Forget Teslas and Rivians—Gary wants to be your personal sugar daddy on wheels
“In a world where trucks named Slate are built like Scandinavian furniture, maybe a car named Gary is exactly the weird, dystopian energy we’ve been missing.”
— Early Gary Adopter

In a bold move that will either revolutionize the auto industry or bankrupt it faster than a crypto-themed Chuck E. Cheese, a new electric vehicle startup named “Gary” is offering to pay people to drive its cars.
Yes, you read that correctly. Gary—the automotive brand that sounds more like your divorced uncle’s bowling partner than a sleek EV manufacturer—is launching with the promise: “Drive Gary, Get Paid.” While Tesla makes you pay extra for a steering wheel and Rivian still doesn’t know what a profit is, Gary is flipping the business model like a pancake at a Denny’s.
How does it work?
According to Gary’s bafflingly confident founder and CEO, Gary Garyson (yes, really), the company uses a “revenue-positive data streaming ecosystem”—which sounds suspiciously like “we’re selling your soul and dashboard habits to advertisers.” In exchange, drivers receive monthly cash payouts, free upgrades, and “a weird amount of personalized birthday messages from AI Gary.”

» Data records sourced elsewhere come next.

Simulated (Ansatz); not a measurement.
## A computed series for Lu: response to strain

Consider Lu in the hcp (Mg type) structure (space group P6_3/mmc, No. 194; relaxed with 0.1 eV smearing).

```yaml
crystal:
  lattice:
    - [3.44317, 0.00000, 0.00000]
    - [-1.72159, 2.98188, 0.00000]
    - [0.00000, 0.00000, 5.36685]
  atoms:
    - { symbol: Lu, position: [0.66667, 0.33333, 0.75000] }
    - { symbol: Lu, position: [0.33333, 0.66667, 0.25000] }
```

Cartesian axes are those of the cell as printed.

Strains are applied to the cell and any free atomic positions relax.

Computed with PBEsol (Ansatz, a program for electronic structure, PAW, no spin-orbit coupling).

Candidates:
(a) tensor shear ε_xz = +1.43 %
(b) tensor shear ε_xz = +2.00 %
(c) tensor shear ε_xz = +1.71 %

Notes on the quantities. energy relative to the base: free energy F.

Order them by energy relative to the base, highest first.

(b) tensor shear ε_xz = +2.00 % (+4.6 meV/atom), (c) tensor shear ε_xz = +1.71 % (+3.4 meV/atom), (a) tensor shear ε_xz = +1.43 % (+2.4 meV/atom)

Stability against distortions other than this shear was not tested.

“It’s simple,” says Garyson. “Other companies charge you for driving their car. We pay you for being part of the Gary movement. You’re not a customer—you’re a data-driven freedom ambassador.”

Vehicle features include:
• A fully electric drivetrain
• A 34-inch panoramic “AdVision™” screen that plays targeted ads while you drive (or cry)
• AI Gary co-pilot, who sometimes sings 80s soft rock when traffic slows
• Optional confetti cannon for when you hit charging milestones
Critics have questions.
Financial experts are calling Gary’s business model “unsustainable,” “likely illegal in 14 states,” and “somehow worse than NFTs.” Privacy advocates, meanwhile, are concerned the vehicle collects biometric data every time you sneeze or say the phrase “I’m kinda hungry.”
But early users—known as Garyans—are enthusiastic. “Look, I was broke, and now I get $47 a month just for sitting in traffic and letting my car listen to my Spotify shame playlist,” said one beta tester. “Gary is life.”
The future of driving?
Whether Gary is the next Apple-on-wheels or just an overfunded fever dream, one thing’s clear: when the car pays you, you start asking fewer questions. Like: Why does the glove box whisper product reviews at night?